Davitt Moroney

Davitt Moroney (born 23 December 1950), is a British-born and educated musicologist, harpsichordist and organist. His parents were of Irish and Italian extraction – his father was an executive with the Anglo-Dutch Unilever conglomerate. From 1968 onward, he undertook his undergraduate and graduate studies in musicology at King's College London, the faculty of which was headed by Thurston Dart, a great influence on the world of early music. Moroney later pursued advanced harpsichord studies with Kenneth Gilbert and Gustav Leonhardt. Moroney also holds performance and teaching diplomas (1974) from the Royal Academy of Music and the Royal College of Music. After earning his PhD in musicology from the University of California, Berkeley in 1980 with a thesis on the music of Thomas Tallis and William Byrd, he returned to Paris and worked mainly as a freelance performer until returning to the United States to serve on the faculty at UC Berkeley in 2001.[1]
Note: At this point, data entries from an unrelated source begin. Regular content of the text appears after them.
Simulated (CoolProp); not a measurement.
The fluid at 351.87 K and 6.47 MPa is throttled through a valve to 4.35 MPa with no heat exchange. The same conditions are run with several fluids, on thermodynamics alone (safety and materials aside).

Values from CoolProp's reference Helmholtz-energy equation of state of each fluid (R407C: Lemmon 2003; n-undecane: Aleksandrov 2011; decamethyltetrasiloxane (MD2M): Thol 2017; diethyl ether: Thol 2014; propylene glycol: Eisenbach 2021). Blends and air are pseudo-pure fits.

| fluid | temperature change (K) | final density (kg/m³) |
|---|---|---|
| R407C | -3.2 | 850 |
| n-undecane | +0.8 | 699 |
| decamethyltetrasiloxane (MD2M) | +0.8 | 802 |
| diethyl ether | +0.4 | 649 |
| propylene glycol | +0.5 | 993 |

Davitt Moroney, on the day of his recital in La Hulpe, Belgium, on 17 June 2011

He has given the first modern performances of much repertoire; the Livre de tablature de Clavescin by Marc Roger Normand Couperin of Turin, whose works he identified in 1997, the complete organ works of Louis Couperin and a newly discovered autograph manuscript of harpsichord music by Henry Purcell.

He has recorded Bach, Biber, Couperin, and others. He won the 2000 Gramophone Early Music award for his recording of the complete keyboard music of William Byrd (see also: My Ladye Nevells Booke and The Fitzwilliam Virginal Book), published on Hyperion Records, which he performed on harpsichord, chamber organ, church organ, clavichord, and muselar.

He has published critical editions of the work of various baroque composers, including a keyboard edition (and his own recording) of Johann Sebastian Bach's The Art of Fugue that contains his own completion of the final unfinished fugue. He has also rediscovered the 40 and 60 part mass Missa sopra Ecco sì beato giorno by Alessandro Striggio, lost since the 17th century, of which he conducted what he believed to be the first performance since the 16th century on 17 July 2007 at the BBC Proms in London.[2]

Until 2001, he was also director of Éditions de l'Oiseau-Lyre, the French-Australian music publishing company which sold its LP business to Decca Classics in 1970.